Common Pitfalls When Paginating Datasets

Introduction

In most software systems, there’s often a need to process, transfer, or display large amounts of datasets. Because of memory or network bandwidth or screen real estate constraints, it’s usually impossible to do this all at once. A very common design technique for dealing with this constraint is pagination, a technique where portions of the dataset are loaded in batches while maintaining a sort of pointer to where we are in the dataset. Anytime a new batch is loaded, the pointer is advanced, and we reach the end of the dataset, at which point we come to a graceful stop. While the pagination technique may seem simple, there are a lot of implementation pitfalls that engineers should watch out for. This is why I’m writing this post, to share some of these pitfalls I’ve seen or even fallen victim to throughout my practice.

What Makes A Pagination Implementation Correct?

It’d be useful to first briefly describe what a correct pagination should be, first from an engineering perspective and second in terms of what an external user using the system should observe.

From an engineering perspective, the task is to construct a query that, when given an input dataset, outputs a new dataset that’s predictably ordered based on a criterion (explicit or implicit) and would remain unchanged as long as the original query remains unchanged. The only thing that changes is what section of this ordered dataset we want to return. What makes a correct pagination even more challenging to implement is when we’re dealing with a dynamic dataset that may potentially be updated in real time while the pagination is ongoing.

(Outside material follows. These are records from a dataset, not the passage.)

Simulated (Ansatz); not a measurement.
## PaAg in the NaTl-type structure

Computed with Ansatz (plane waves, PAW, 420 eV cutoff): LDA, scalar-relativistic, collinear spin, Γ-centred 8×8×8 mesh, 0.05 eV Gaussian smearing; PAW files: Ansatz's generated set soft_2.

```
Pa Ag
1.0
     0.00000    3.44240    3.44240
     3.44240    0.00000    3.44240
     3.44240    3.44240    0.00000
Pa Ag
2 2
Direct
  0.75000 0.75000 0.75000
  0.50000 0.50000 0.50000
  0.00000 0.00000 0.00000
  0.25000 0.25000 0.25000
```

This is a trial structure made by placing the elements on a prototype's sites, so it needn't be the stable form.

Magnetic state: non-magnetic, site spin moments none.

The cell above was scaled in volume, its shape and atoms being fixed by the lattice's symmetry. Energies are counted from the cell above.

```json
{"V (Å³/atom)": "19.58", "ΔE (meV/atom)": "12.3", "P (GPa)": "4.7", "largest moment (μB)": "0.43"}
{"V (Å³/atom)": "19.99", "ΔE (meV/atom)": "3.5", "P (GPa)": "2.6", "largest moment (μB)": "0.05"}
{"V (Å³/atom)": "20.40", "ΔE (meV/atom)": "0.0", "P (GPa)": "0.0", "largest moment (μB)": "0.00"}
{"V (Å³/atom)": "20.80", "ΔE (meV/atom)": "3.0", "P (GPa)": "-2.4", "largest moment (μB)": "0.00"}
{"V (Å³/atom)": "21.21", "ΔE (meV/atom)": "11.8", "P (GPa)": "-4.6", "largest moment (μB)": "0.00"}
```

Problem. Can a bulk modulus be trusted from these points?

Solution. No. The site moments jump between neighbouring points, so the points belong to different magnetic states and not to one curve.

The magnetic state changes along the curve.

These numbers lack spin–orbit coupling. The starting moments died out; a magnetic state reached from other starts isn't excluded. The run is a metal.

From the perspective of an external observer using the system, an ideal pagination should meet the following criteria:

All entries in the source data should be seen and be seen exactly once.
The total number of entries returned per page should be at most the batch size.
It should be able to reach the end of the dataset gracefully.
It should be able to meet all 3 invariants above for dynamic datasets too.
It should be able to handle changes in page size without breaking the first 3 invariants.

Yet, several pagination implementations fail at least one of these invariants. Below is a non-exhaustive list of common pitfalls that many implementations fail to account for that lead to them producing incorrect pagination. I’ll not get too detailed, but I’ll give a short reason why they can produce incorrect pagination.

Pitfall 1: Paginating without sorting the data

While this may seem unlikely or obviously wrong, I’ve seen buggy pagination implementations that fail to sort the source data.

Pitfall 2: Sorting by a mutable field

This is bad because it can lead us to seeing the same item more than once or skipping an item if the sort field is updated while pagination is ongoing.

Pitfall 3: Sorting by a non-unique field with a smaller variance than the page size

This is when the sort field has more duplicates than the total page size. Example is when the paginated dataset is sorted by first names yet 15 entries share the same first names but the page size is, say 10. This can lead to skipping or duplication when paginating with the offset pagination pattern. In cursor-based pagination, this would almost invariably lead to a deadlock where you never reach the end of the data stream.

Pitfall 4: Sorting by a non-unique field

This is only a problem for cursor-based pagination techniques, where it invariably will lead to returning the same item multiple times.

Pitfall 5: Unstable order of sort fields when multiple fields are used for sorting

This is bad because unpredictable ordering of the sort fields would produce different datasets on each pagination iteration. While this may sound unlikely, it can happen in implementations where the query fetching the data is dynamically generated.

Pitfall 6: Using absolute indexing on a mutable dataset

This is only a problem for limit..offset pagination techniques. Any time a new entry is added to the dataset or removed while pagination is ongoing, data will either be skipped or returned multiple times.

All of these issues have one problem: they lead to skipping some entries, returning some entries more than once, or even, in extreme situations, an actual deadlock where the system can never reach the end of the dataset. Depending on your use case, duplication or skipping may be a tolerable tradeoff or bug, but if you’re, say, paginating over a list of transactions to be used in an inventory system, you might want to avoid skipping entries or even returning duplicate entries. Deadlocks, on the other hand, are non-negotiable, and all pagination algorithms should be designed to avoid that.